Sometimes you just have to laugh it off

Jordyn Mott
Majors: Spanish Education & English Education
Spring 2017 Semester in Buenos Aires, Argentina

The first few days of Buenos Aires have been new, overwhelming, and exciting. Everyone who studied abroad that gave me advice told me this, “Sometimes you just have to laugh it off.” That has never been more true..

laugh about it

Because if you don’t, you might cry. Lol, just kidding. You probably aren’t going to cry, but you might hold it all in and become frustrated and start feeling overwhelmed. Two of the biggest obstacles so far that have been great to laugh about have been Public Transport and Language Barriers.

16442720_1598012490216151_417809380_oPublic Transport

I’ve never really taken public transport besides the train to Chicago and a taxi around Chicago. So image being a first-timer to buses, subways, and trains. And then imagine doing it deaf. Because if you imagine doing it deaf that might equal being in a new city with busses that don’t have scheduled times, no wifi, and no bus routes. Factor in that you don’t completely know the language, and you are golden.

I’m just making light of it all. It is hard, but it’s funny. It is also one of the best feelings in the world when you finally get it right. I was so proud when I got me and my roomie from our house to the bus stop and then I got us off at the correct bus stop! We were geeked!!

The funniest moment on public transportation was today. We checked where we needed to go and what stop to get off right before we left home (because we don’t have Internet on our phones and wifi isn’t reliable) and headed for the bus stop. As we were standing by the door to get off the bus the door didn’t open. AKA we couldn’t get off at our stop. The older lady next to us (all in Spanish with the help of some hand movements) told us that we had to push the button on the rail so that the driver knew he needed to open the middle door at the stop. Go figure. We looked like such tourists with our backpacks and we for sure looked like idiots as we stood right in front of the doors and were dumbfounded when we couldn’t get off at our stop.

But we laughed a lot about it. Plus we also learned the word for bus stop, which is “parada” and its likely engrained in our brains now, haha.

Language Barriers

It’s fun and challenging communicating in a language that you partially know but want to learn. It’s very common in Argentina to “solve the world’s problems” (as my boyfriend says) which in my mind means to talk about everything that you probably wouldn’t want to talk about at the Thanksgiving dinner table. Whenever someone from here finds out that I am American, they ask, “So what do you think about Donald Trump.” It makes me laugh every time because it is sort of an unspoken rule back home to not bring up politics, EVER. It’s even funnier to try to swerve the question or try and answer it in Spanish!

So far my best conversations have been with Taxi drivers. They have also been the conversations that I have been the most fearless, as in unafraid to make mistakes.

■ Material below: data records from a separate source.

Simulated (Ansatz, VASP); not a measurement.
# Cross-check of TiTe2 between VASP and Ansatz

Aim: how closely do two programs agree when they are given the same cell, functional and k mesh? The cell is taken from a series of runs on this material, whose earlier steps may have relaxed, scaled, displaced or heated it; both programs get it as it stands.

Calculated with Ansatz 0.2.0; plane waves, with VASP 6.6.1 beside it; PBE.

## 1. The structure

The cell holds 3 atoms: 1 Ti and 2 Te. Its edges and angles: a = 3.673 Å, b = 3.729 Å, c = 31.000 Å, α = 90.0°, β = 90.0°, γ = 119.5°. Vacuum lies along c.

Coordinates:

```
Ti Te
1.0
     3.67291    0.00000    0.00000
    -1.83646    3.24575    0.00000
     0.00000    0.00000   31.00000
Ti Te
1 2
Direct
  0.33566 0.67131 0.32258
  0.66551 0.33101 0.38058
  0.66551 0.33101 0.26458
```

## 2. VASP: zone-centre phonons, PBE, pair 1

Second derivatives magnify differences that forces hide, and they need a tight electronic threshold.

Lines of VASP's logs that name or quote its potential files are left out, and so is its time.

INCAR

There have been two really funny word errors that I hope you guys will giggle at. The first was by our friend Peyton. She was eating lunch (around 4 pm here) and they call it “merienda” which is their word for the time between lunch and dinner where you have a small snack and some tea. She meant to ask, “are they having merienda” but instead she asked, “are they having mierda.” In case you were wondering, “mierda” is shit. We are still laughing about that one.

The second error was by me. Today I was talking to my host mom and I was trying to say, “Yeah, you have to have balance in life.” But the words for balance in Spanish are not interchangeable like they are in English. What I mean is that an account balance and balancing work and school aren’t interchangeable in Spanish. So I said “saldo” which is an account balance, or total, and I should have said “equilibrar” which is what I meant. Basically, I said to her, “You have to have (account balance) in life.” I know, I’m so cool and deep. She looked at me like so confused and then laughed. I laughed too, of course.

The best part about everything being new is that you don’t fail, you learn. Each experience is a hilarious story that you can’t wait to tell your friends.